Criminal probe targets French home-cleaning chain Shiva over concealed work claims

Three cleaning agents accuse the 700-franchise firm of acting as an employer while calling itself a mere intermediary, avoiding social charges and employee protections.

Investigation opened

A criminal investigation has been opened in Paris against home-cleaning brand Shiva following a complaint from three cleaning agents, the Paris prosecutor's office told AFP on 13 June 2026. The probe, entrusted to the regional directorate for economy, employment, labour and solidarity (DRIEETS), will examine accusations of concealed work and illegal supply of labour. The complaint was filed in January 2026, according to the investigative website Basta!, and has now become public.

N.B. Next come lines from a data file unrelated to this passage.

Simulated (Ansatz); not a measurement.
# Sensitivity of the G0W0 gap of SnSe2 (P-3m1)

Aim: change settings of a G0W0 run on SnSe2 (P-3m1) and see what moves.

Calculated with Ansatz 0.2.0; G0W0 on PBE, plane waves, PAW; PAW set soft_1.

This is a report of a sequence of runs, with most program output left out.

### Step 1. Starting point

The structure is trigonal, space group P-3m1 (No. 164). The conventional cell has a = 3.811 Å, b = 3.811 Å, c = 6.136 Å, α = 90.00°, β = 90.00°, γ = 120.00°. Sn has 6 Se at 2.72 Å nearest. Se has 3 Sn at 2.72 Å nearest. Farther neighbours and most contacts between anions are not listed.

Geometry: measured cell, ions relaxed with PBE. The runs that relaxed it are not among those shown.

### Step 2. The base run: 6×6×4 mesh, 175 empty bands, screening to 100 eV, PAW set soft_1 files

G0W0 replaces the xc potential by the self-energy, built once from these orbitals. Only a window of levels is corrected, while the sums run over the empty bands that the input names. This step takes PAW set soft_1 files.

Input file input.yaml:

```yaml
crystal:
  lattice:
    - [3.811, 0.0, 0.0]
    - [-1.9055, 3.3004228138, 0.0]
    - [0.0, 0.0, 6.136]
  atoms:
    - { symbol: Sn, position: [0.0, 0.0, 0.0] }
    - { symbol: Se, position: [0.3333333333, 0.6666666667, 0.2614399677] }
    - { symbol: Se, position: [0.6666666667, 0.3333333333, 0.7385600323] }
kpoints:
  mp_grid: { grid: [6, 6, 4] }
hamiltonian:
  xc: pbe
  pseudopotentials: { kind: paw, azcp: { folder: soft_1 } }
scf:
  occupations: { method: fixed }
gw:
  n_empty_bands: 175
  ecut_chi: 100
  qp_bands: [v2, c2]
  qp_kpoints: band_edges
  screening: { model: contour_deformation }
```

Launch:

Shiva has become one of the largest cleaning companies in France without assuming the social charges and obligations that normally fall to an employer in the cleaning sector.

Hector Bernardini, Jean Simon, Lucie Rain, Magali Woch and Marianne Jacob

The complaint's core accusations

The three agents argue that while Shiva presents itself as a mere facilitator (mandataire) between households and cleaners, the reality is an employer-worker relationship. Their complaint cites a "véritable lien de subordination" (genuine subordination link): cleaners must be geo-locatable during work, Shiva manages their holidays and pay increases, and the company makes "frequent, even systematic" use of fixed-term contracts that let it avoid dismissal indemnities. The lawyers describe the model as institutionalised precariousness.

Its model rests on a form of institutionalized precariousness, while Shiva brandishes a supposedly premium marketing positioning and a discourse that claims to restore dignity to often undervalued cleaning professionals.

Hector Bernardini, Jean Simon, Lucie Rain, Magali Woch and Marianne Jacob

The company's response

Contacted by AFP, Shiva stated that it "welcomes without reserve any examination of its activity" but added that it had not been informed of the investigation until now. A spokesperson said the brand "pays scrupulous attention to the legality of its activities, in line with its franchisees", operating strictly within the agent status defined by law. The company insists it is a mandataire, not an employer, and denies any infringement.

Legal precedent and economic scale

Shiva belongs to the Domia group and has grown into one of France's leading home-cleaning networks, with 700 franchised outlets and a 2025 turnover of €63.8 million. The case echoes the Deliveroo platform-work rulings, where courts reclassified independent contractors as employees. If the investigation finds a genuine employment relationship, the group could face substantial social-security and tax back-payments, as well as sanctions for concealed work.